Installing Googler, The Command Line Google Search

7th July, 2017 by

You can’t remember everything. When it comes to configuring and managing a Linux server there is an awful lot to remember. We’ve probably all had the experience of being in the middle of something at the command line and then forgetting the exact sequence of flags or commands to achieve what we want. Sometimes a man page’s wall of text of can be slower to comprehend than finding your answer in someone else’s guide. When this happens, only a quick trip to a search engine window can help.

No Service Tech Woes

Sometimes you may not want to move away from the command line and break your flow. Or, as anyone who has ever done co-location hosting will probably know, you can sometimes find yourself in the bowels of a data center with no mobile phone signal and the only internet connection you have is via the command line interface of the server you are working on. It’s called being between a rock and a hard place!

Search Solution!

If you ever find yourself in this situation, wishing you could do that search on your server – there is a solution in Googler! Googler is a command line tool that will take a query from you and will then return the textual result from a search via Google. This provides you with both links to websites and the overviews of the page it links to. You can then quickly use a text mode browser to view the page to access your answer.

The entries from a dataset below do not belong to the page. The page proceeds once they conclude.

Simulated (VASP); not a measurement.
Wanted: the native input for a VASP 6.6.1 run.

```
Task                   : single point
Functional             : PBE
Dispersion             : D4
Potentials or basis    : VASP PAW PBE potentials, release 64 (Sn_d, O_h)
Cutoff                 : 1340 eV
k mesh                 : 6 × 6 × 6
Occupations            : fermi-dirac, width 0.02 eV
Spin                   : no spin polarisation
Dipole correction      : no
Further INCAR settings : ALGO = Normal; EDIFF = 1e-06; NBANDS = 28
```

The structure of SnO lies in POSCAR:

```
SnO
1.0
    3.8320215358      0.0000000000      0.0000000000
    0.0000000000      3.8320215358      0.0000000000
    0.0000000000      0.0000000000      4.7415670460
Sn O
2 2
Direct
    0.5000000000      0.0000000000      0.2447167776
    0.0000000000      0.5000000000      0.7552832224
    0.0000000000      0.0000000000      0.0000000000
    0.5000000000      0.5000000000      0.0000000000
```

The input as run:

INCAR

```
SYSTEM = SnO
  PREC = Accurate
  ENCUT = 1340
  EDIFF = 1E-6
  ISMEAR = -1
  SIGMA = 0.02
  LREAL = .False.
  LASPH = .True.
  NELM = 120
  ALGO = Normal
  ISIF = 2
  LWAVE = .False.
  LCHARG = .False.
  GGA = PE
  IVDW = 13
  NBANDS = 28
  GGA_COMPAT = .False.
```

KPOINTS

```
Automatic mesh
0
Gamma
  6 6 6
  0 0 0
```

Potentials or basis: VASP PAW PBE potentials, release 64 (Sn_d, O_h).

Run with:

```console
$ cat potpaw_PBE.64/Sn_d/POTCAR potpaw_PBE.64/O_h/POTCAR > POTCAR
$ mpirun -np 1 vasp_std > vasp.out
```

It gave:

To find the answers to all of your Linux questions, make sure that you visit this page. Your command line life will get easier, we promise.

What is Googler?

Googler itself is a Python powered tool and is available on GitHub. The easiest way to fetch it for use is to use ‘Git’. Let’s start by installing ‘Git’. You will need ‘Make’ to perform the install so we’ll also include instruction to install ‘Make’. To get the most out of Googler you’ll need to have a web browser installed. If you don’t have one, I recommend ‘Lynx’. For Debian/Ubuntu users, ‘Git’ can be installed with:

    sudo apt-get update
    sudo apt-get install git make lynx

For CentOS/RedHat users it can be installed with:

    sudo yum install git make lynx

With Git installed, you can now clone the repository for Googler from GitHub:

    git clone https://github.com/jarun/googler/

Now change to the freshly created Googler directory and install it:

    cd googler
   sudo make install 

Googler is now installed and ready for use. There are some BASH completion options available that come with it that can be installed. To install this on Debian, Ubuntu, CentOS and Red Hat use the following command:

    sudo cp auto-completion/bash/googler-completion.bash /etc/bash_completion.d/

The next step is to ensure that Lynx is now set as the default web browser. To do this we’ll set an environment variable in /etc/profile.d

    sudo nano /etc/profile.d/browser.sh

Next paste in the following line:

    export BROWSER=lynx

Now save and exit the file. Changes will only take place after your next login. So for this session, you can paste the export line in at the command line to set the variable.

Once finished, Googler is now ready to go, and can load web pages from the searches into your web browser for reading. Using Googler is as simple as:

    googler 100tb

This will bring up a screen with results for the Google search 100TB. There will be a small prompt at the bottom of the screen, and by default Googler will return ten results. You can enter the number before a search result at the prompt and the page it relates to will be opened in Lynx for you to browse and read. Googler has a number of extra flags you can use that can be accessed by using:

    googler -h

Alternately, when in Googler you can type a question mark (?) at the prompt in order to get a list of command help on the screen. Anything you type that isn’t a command will become a new search. When you want to quit, you can simply hit the ‘q’ key.

There you have it – the power of Google and all the information you may need at your fingertips while at the command line. You never know just when you might need it.